New Partnerships Highlight The Increasing Value Of Women’s Sports
BY ADAM GROSSMAN
Over the past three months, companies including Barclays, Budweiser, and AT&T have announced new sponsorship relationships across a variety of women’s sports. Nike hosted the 2019 WNBA draft as part of its partnership with the WNBA to be the league’s exclusive on-court uniform and clothing retailer. The WNBA also announced a new multi-year agreement significantly increasing the number of league games that will be broadcast annually.
The relatively recent influx of sponsorship dollars into women’s sports is a significant reversal of historical trends. A 2018 Statista report found that women’s sports receive only 0.4% of total sports sponsorships. More specifically, sports sponsorships are a $106.8 billion global market and only $427 million was spent on women’s sports. The lack of investment was in part due to the lack of exposure. In 2014 only 3.2% of “broadcast time” was dedicated to women’s athletics.
There have been two factors driving the increasing interest in women’s sports partnerships. The first reason is that investments in women’s sports at both the youth and professional levels are paying dividends especially since the passage of Title IX. Over 3.3 million girls are now participating in youth sports in the U.S., which is an all-time high.
This increase in youth participation has come in large part because successes of female athletes at the highest levels including professional sports leagues, the Olympics, and the Women’s World Cup. For example, the 25.4 million viewers for the 2015 Women’s World Cup final made it “the most-viewed soccer game ever in the United States–men’s or women’s–by a giant margin” at the time.
More specifically, girls now have role models that demonstrate the achievement in their sports both on and off the field. Not only can women compete professionally but they can also become brand ambassadors for global companies. As former WNBA superstar Sheryl Swoopes said, “When I was 16, I didn’t have that dream because I had no idea that [it] was even possible. Now these girls see it as a possibility to be part of brands like Nike.”
Nike is an important company to highlight when looking for the second main reason for the increase in partnership spend in women’s sports. Companies with significant business-to-consumer (B2C) revenue streams like Nike want to be able to reach women to drive revenue to their businesses. Nike’s CEO Mark Parker has specifically stated that female consumers represent a “tremendous opportunity moving forward… [in part because] the women’s business is over-indexing our men’s growth.” The company is launching new products including yoga pants and sports bras in an increasing number of sizes in part after seeing double digit growth in the Air Jordan business for women.
It’s not just Nike that is looking at women to fuel growth. Companies with significant consumer revenue streams including Barclays, Budweiser, and AT&T represent a larger push by businesses to more aggressively target female consumers to fuel growth. According to a report in 2017 by the Women’s Foodservice Forum, McKinsey & Co. and LeanIn.org, women make 85% of all consumer purchasing decisions. A 2013 report by Ernst & Young stated women would have an effect “at least as significant as that of China and India” on the global economy over the next ten years.

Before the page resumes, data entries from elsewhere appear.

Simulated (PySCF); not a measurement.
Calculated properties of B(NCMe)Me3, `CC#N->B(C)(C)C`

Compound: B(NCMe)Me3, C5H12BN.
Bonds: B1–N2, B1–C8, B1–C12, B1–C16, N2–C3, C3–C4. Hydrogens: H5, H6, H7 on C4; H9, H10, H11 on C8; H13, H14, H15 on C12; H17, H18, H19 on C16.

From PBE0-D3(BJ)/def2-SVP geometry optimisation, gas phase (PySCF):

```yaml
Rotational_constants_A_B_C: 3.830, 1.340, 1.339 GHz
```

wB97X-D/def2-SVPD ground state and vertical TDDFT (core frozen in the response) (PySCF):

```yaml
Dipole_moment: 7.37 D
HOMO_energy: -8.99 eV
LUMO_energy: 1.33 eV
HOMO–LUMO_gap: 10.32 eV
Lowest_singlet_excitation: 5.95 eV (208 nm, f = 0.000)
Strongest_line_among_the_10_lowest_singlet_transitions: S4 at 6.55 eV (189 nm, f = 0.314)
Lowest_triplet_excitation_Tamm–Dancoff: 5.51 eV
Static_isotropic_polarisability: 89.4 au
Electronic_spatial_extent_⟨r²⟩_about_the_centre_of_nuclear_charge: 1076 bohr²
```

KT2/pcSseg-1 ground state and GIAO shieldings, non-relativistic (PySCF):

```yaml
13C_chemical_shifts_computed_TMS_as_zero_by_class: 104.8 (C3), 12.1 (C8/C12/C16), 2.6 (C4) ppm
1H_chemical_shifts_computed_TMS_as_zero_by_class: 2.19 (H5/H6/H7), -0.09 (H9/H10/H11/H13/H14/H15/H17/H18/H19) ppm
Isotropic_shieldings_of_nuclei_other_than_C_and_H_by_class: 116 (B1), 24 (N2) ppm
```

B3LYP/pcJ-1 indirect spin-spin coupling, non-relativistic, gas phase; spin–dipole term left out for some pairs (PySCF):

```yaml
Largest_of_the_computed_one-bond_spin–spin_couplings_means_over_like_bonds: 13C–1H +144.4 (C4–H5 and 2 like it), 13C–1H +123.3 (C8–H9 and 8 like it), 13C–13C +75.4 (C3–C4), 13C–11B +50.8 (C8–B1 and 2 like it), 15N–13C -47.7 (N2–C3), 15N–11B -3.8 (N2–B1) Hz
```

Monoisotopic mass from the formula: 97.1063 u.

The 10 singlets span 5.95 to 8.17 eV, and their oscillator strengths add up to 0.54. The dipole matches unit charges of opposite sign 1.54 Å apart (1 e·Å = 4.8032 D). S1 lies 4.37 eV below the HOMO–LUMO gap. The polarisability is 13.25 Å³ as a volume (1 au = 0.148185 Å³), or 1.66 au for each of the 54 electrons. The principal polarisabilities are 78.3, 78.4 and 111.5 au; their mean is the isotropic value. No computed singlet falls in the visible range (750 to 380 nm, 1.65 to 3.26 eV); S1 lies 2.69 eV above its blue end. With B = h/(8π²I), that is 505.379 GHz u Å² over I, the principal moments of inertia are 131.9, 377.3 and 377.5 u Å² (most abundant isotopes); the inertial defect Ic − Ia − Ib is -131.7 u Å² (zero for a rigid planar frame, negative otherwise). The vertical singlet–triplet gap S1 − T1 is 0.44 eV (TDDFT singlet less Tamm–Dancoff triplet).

It is not a coincidence that Nike, Barclays, Budweiser, and AT&T are some of the earlier movers in increasing their women’s sports investment. A key element in the Block Six Analytics Corporate Asset Valuation Model (CAV) is examining the fit of partnership activations to a company’s ROI and ROO goals. These companies have already made multi-million dollar commitments in sports partnerships because of their belief that these investments will help them generate revenue and better engage with new or existing customers. In fact, Budweiser has publicly moved to a performance-based model when evaluating sponsorships to measure performance in a similar way that the CAV does (Budweiser is not a B6A client).
These companies likely see the unique opportunity that exists in women’s sports. Women’s sports partnerships have historically been underinvested, are relatively inexpensive compared to many men’s sports investments, and can help these companies reach female consumers. More specifically, many companies are looking to more aggressively target female customers at the same time that women’s sports popularity is achieving record numbers. This dynamic demonstrates why these recent deals should be the start of growing investment in women’s sports partnerships.